A copy of the order was served upon the defendant in Baltimore, Maryland, who thereafter appeared by his counsel for the purpose only of objecting to the jurisdiction of the court, and moved the court to dismiss the suit and quash the attachment upon the following grounds:
Thereafter, the case coming on to be heard, counsel appearing for the defendant for the purpose of objecting to the jurisdiction and for the purpose of the motions filed only, and further moving the court to vacate and set aside the orders issued, and to quash the service of summons in the action, and to dismiss the case, certain facts were found, without prejudice to any motion of the defendant, and without enlarging the appearance of the defendant, as follows:
Afterwards the court delivered an opinion in which the judge directed that the former order, amounting to an attachment, should be set aside, and held that, inasmuch as personal service upon the defendant in the action might yet be obtained by alias summons, he would not then dismiss the action. Later, the plaintiff refused to direct the issuance of alias summons, and upon motion judgment was entered dismissing the action, and a certificate was made by the court.

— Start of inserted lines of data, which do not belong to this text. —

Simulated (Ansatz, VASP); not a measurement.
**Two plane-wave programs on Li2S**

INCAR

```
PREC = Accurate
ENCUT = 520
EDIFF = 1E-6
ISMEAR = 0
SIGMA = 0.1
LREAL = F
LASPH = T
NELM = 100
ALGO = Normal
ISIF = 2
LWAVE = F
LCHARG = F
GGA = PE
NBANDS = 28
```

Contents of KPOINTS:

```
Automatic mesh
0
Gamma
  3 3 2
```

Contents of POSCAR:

The certificate states that the judgment complained of in plaintiff's writ of error, which was set out, is based solely upon the ground that the court had no jurisdiction as a [229 U.S. 31, 36] Federal court to grant relief to the plaintiff by subjecting to the claim of the plaintiff the assets and credits of the defendant, to be attached in the case, without personal service of summons upon him, or his voluntary appearance in the cause, and that the motion filed in the case did not constitute a voluntary appearance, and that the court, as a Federal court, had no jurisdiction to grant a personal judgment against the defendant, or to make a final judgment or order, subjecting to the claim of the plaintiff the assets and credits of the defendant so sought to be attached.
The attachment was sought to be levied and was claimed to be authorized under the act of June 1, 1872 (17 Stat. at L. 196, chap. 255), now 915 of the Revised Statutes (U. S. Comp. Stat. 1901, p. 684). It is as follows:
Assuming that the attachment could be issued under the laws of West Virginia, under this statute was there authority in the courts of the United States to issue the attachment, it appearing that no service had been or could be made upon the defendant, and that he had not appeared in the action?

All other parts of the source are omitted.